The proud history of the student movement unfortunately has few new chapters. It is not, however, for lack of effort by student organizers: Student organizers across the United States still wage countless militant and key struggles for justice. Yet these efforts at organizing do not result in the kind of mass struggle that characterized past years. Why is the countrywide student movement under the boot-heel of predatory banks and abusive administrations if student organizers today work as hard as ever?

The student movement—like any progressive movement—does not exist independently of society at large. If the general social mood is progressive, the student movement grows; if the social mood is conservative or reactionary, the movement suffers.

It is consequently no surprise that the student struggle faced serious blows after the 1990s, when a general wave of anti-people reaction swept the globe. People’s movements—communist and non-communist—suffered from dwindling numbers and low morale as the socialist governments of Eastern Europe and Russia were dissolved. The left as a whole suffered; the falling tide lowered all boats.

Student organizing was no exception. Campuses, which in the 1960s and 70s had been battlegrounds for opposition to the war in Vietnam, fell quiet. By the 2000s, there had been some recovery amid the anti-globalization movement, but those gains were again reversed in the sharp turn right after the September 11th attacks and the beginning of the “War on Terror.” The Occupy movement again breathed some life into the hobbled students’ movement, but that new life was again short-lived. Twenty years of right-wing backlash dealt the student movement setback after setback.

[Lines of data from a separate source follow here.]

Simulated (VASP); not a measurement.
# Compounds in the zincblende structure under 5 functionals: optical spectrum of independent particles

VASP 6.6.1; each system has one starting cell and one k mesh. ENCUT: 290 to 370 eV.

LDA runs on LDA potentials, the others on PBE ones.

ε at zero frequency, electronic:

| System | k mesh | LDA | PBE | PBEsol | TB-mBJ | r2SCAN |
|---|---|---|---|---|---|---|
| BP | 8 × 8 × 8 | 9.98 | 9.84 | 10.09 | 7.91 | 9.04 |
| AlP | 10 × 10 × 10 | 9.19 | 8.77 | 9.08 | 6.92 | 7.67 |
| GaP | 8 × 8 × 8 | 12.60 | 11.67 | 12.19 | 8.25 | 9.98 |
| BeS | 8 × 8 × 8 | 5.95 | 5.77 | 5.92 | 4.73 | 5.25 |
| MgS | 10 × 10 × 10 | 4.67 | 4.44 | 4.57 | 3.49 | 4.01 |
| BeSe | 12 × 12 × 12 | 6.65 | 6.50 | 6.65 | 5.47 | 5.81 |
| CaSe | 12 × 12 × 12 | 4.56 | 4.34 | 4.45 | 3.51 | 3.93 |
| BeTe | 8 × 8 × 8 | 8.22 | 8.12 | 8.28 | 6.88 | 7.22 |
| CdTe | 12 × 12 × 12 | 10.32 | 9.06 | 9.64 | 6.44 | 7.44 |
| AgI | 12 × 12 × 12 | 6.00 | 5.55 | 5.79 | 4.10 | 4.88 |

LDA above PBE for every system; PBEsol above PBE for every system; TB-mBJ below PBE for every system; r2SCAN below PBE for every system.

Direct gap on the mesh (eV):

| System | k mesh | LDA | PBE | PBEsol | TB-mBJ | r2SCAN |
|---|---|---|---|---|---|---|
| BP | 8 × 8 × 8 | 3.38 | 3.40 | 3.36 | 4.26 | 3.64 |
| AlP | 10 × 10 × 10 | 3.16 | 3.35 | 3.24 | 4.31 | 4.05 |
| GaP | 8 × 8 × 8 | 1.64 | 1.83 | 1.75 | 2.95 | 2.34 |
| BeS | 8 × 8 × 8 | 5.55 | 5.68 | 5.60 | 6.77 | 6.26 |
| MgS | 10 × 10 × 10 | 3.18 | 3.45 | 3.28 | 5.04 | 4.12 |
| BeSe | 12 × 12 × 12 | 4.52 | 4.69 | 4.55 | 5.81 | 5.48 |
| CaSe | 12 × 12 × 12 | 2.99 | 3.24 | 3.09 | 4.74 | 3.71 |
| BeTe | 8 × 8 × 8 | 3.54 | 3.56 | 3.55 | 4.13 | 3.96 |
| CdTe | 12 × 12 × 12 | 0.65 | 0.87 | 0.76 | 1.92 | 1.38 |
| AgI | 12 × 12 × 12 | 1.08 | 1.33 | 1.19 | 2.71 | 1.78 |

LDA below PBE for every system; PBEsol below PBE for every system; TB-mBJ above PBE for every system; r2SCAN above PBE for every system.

In keeping with global austerity measures, university administrations across the United States adopted fashionable neoliberal policies, ranging from cutting back on financial aid to ending affirmative action policies. Tuition prices skyrocketed in state and private schools alike.

Among the most serious setbacks was the abandonment of the student movement’s integration with broader class and national liberation struggles. Student organizers stopped looking to labor, Black and Native liberation leaders for inspiration and began to rely “only on students.” Movementism—the idea that individual struggles are independent and should remain separated—replaced class struggle; students “stepped back” and let the struggles that had previously been the student movement’s bread and butter go on their own.

This was not a trend unique to the student movement, but the results were the same: revolutionaries became isolated activists, and the  broad mass movement stood in chaos.

One of the most pernicious trends to come out of the post-Cold War student movement is the embracing of ideologies which render student organizing defenseless in face of reaction. With the post-Cold War era came the general movement’s welcome of “post-modern,” “post-Marxist,” and eclectic ideologies, which downplay the role of class in revolutionary organizing. Liberal ideologies—denying oppressed people’s rights to and need for revolutionary action altogether—also helped steal the student movement’s revolutionary vigor.

These ideological orientations have produced a style of work which is extraordinarily disorganized and slothful, particularly after the Occupy Movement promoted a culture of “leaderless” organizing. The work of student organizing can become extremely slow-moving, erring on the side of inaction, abstention and bureaucratism, which makes involvement in progressive organizing unattractive to the student masses. Meanwhile, such organizations are particularly unwelcoming to students who must work to support themselves while at school.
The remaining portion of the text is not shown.